Making the case for cloud only
How we persuaded the Financial Times Technology department to move everything to the cloud.
Moving the FT’s infrastructure from hybrid to “cloud only” was a large, multi-team, multi-year, multi-solution, multi-bloody-difficult project. This is the story about how we got so many parts moving in the same direction and the prize we got at the end.
The Financial Times used to have hardware and services running from data centres in New Jersey and the outskirts of London (Watford and Park Royal). Looking after your own kit is expensive and time consuming. The costs of hardware and software support and licensing, and the risks in terms of cyber security and reliability of ageing systems were not things the FT Technology department wanted. However, moving all the capabilities those older systems gave the FT (such as our core content management system, and publishing and distributing the newspaper) was not a very appetizing prospect.

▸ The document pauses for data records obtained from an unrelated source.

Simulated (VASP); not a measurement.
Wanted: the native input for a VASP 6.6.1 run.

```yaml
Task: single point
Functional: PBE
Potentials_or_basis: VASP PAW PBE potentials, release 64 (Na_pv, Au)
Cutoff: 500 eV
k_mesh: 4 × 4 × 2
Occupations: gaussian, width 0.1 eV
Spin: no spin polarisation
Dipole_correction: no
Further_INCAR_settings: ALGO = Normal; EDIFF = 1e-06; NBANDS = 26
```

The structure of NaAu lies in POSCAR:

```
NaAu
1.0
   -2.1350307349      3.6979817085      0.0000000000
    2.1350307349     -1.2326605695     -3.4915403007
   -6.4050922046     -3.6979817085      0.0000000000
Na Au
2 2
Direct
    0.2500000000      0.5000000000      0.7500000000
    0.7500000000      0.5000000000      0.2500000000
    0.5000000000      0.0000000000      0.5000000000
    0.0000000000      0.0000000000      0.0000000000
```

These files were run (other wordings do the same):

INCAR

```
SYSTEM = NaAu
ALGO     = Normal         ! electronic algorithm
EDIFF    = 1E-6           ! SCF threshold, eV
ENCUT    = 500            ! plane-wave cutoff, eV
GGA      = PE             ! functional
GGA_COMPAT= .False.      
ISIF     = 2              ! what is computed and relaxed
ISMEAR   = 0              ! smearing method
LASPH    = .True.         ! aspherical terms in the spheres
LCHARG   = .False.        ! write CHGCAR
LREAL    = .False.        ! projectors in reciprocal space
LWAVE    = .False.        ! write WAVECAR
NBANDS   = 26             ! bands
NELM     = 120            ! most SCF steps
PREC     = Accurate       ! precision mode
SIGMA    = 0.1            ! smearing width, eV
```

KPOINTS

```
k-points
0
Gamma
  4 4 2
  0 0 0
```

Large technology projects are hard. Almost all the teams in FT Technology needed to be involved in (re)moving those services. Coordinating, cajoling and collaborating across so many streams of work was a huge task.
In the summer of 2017 we talked with the then CTO, John Kundert, about the next step up from our existing “cloud first” strategy. Something simple and easy to communicate was needed. For a short, happy, interlude I genuinely thought I was a visionary for saying “how about we call it Cloud Only”. 20 minutes later I had googled the phrase and felt considerably less clever. I was a long way from the first to use it, but the CTO liked it, so we were off. JK wanted a deadline and so Cloud Only became Cloud Only 2020.
If we wanted to get out of looking after our own equipment in data centres someone would have to be willing to pick up the unglamorous task of badgering a lot of people for (potentially) years.
Sarah Wells (Technical director of Operations and Reliability in FT Technology) has spoken about large projects needing clarity, communication and empathy if you want other people to share your goals and help you achieve them. Let’s break that down a little:
- Why do it (and why now)
- What is the finish line/how we know we are done
- Do far more than you initially think you need
- Use simple messages, slack, email, even posters and more
- Use nudge theory
- Use E.A.S.T. — Make it Easy (remove blockers), Attractive (show how it will be better for them or the organisation), Social (compare progress and get public commitments) and Timely (choose the right time to communicate)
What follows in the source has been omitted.